You should also be able to do something like
if (first_sig = "_____________________________________________________ +_/_____/_____"){ print "There is no first signature"; } else{ print "Document has a first signature"; } if (second_sig = "____________________________________________________ +__/_____/_____"){ print "There is no second signature\n"; } else{ print "Document has a second signature\n"; }
this also includes if your date is only 8 characters eg: 1/1/2013. if not, then dont worry about it.
this is also based off of the example you provided and will only work if every rtf file your editing is formatted identical to it. also fyi, if you open this or any document in a hex editor, you will see the formatting of the file, and can manually parse it to get whatever data you want.

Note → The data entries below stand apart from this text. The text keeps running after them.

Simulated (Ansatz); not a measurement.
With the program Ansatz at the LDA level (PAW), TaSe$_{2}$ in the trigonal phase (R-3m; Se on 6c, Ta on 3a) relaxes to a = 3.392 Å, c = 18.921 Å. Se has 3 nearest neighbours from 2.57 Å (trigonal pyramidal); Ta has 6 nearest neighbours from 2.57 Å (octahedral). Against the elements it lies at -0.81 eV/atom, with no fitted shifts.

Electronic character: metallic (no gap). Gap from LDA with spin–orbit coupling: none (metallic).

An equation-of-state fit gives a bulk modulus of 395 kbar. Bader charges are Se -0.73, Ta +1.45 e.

Replies are listed 'Best First'.
Re^2: How can I find a line in a RTF file?
by kevyt (Scribe) on Aug 09, 2014 at 18:43 UTC
    Thanks. I almost have this working. I dont know how the index works in the code above. I need to do more searching for @- and @+.

    I'm scanning the documents on a windows OS because the dates will change if I transfer to linux. the documents might also have several pages of text between the "Date of Last Update" and signatures. I'm on a team of a few people trying to determine why policies take so long to get signed. I have not used perl extensively for several years. Thanks for your help. I'll update the page with the code and 2 sample files when I am done.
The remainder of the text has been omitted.